I often get asked for advice on tuning the DRS migration threshold, and my standard answer is to stick with the default. However, I can appreciate that when you provide a nice looking slide bar with five possible settings there is a natural tendency to want to change things, and trying to convince people to resist this urge requires a bit more than a simple “stick with the default”. So let me explain why, in most situations, keeping the default migration really makes sense.
1. The DRS algorithms are complex and even seemingly minor changes can have far reaching side affects should resource contention develop. VMware engineers put a lot of thought into the default values and what better advice can I offer than to go with what the experts recommend?
2. Many times I find that admins want to tune/change the migration threshold right out of the box without a clear goal in mind. While tuning in an effort to improve things or fix a problem makes sense, tuning just for the sake of tuning can create problems.
3. It’s not uncommon to find that a perceived DRS issue that is driving the desire to tune/change the migration threshold is actually the result of something outside of DRS, in which case tuning the migration threshold can be counter productive.
For example, I recently talked to an admin who was concerned because following an upgrade to ESXi 4.1 DRS didn’t seem to be doing as good a job balancing memory. In discussing his concern I discovered that DRS was fine and the problem was confusion in how to interpret the memory statistics displayed in VCenter. When the memory statistics were put in the proper context the customer could see that DRS was doing a great job at balancing memory. The admin commented that he had been playing with different migration threshold settings for several weeks in an effort to “fix” DRS, which is unfortunate considering there was never a problem.
Of course this naturally begs the question “When should I change the default migration threshold”? The decision to change the migration threshold should be based on the number of DRS induced migrations occurring in your cluster. If you feel DRS is doing too many migrations, and putting extra overhead on your hosts, you could move the migration threshold to a more conservative setting. On the other hand, if you aren’t seeing much DRS activity in your cluster and feel you could benefit from more migrations you might choose to move to a higher, more aggressive setting.

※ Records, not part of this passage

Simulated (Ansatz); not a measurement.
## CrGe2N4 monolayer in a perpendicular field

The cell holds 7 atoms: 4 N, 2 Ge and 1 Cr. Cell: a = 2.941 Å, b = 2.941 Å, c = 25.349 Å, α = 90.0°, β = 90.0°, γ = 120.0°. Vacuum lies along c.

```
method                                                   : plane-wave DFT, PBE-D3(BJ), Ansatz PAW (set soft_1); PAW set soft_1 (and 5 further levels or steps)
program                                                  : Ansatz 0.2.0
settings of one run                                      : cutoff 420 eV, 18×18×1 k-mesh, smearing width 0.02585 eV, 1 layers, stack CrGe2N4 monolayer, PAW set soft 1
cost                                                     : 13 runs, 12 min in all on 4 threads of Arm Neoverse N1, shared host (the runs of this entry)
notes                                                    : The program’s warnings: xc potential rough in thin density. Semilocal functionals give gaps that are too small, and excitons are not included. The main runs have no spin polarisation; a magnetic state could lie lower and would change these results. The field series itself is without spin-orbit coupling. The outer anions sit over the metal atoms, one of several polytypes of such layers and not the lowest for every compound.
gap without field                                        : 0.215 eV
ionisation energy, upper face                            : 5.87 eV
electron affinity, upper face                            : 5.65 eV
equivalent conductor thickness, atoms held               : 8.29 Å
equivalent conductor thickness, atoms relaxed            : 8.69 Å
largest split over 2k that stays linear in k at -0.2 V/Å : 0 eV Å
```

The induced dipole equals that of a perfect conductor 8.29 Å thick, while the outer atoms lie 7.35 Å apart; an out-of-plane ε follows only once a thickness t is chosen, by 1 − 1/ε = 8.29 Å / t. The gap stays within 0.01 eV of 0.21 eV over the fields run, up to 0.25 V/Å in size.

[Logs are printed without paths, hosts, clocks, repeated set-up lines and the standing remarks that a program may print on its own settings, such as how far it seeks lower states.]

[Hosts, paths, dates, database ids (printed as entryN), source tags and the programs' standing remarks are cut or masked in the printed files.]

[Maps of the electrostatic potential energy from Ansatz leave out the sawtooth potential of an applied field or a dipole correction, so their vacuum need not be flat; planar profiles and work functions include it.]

So in summary, always start with the default migration threshold. Monitor the number of DRS invoked migrations over a period of time. If you decide, based on the number of DRS invoked migrations (or lack thereof), that it makes sense to change the default, adjust things slowly over time and see how it works. Just be careful to ensure that you have a good handle on the “issue” you are addressing and a clear goal for what the expected impact of the change should be.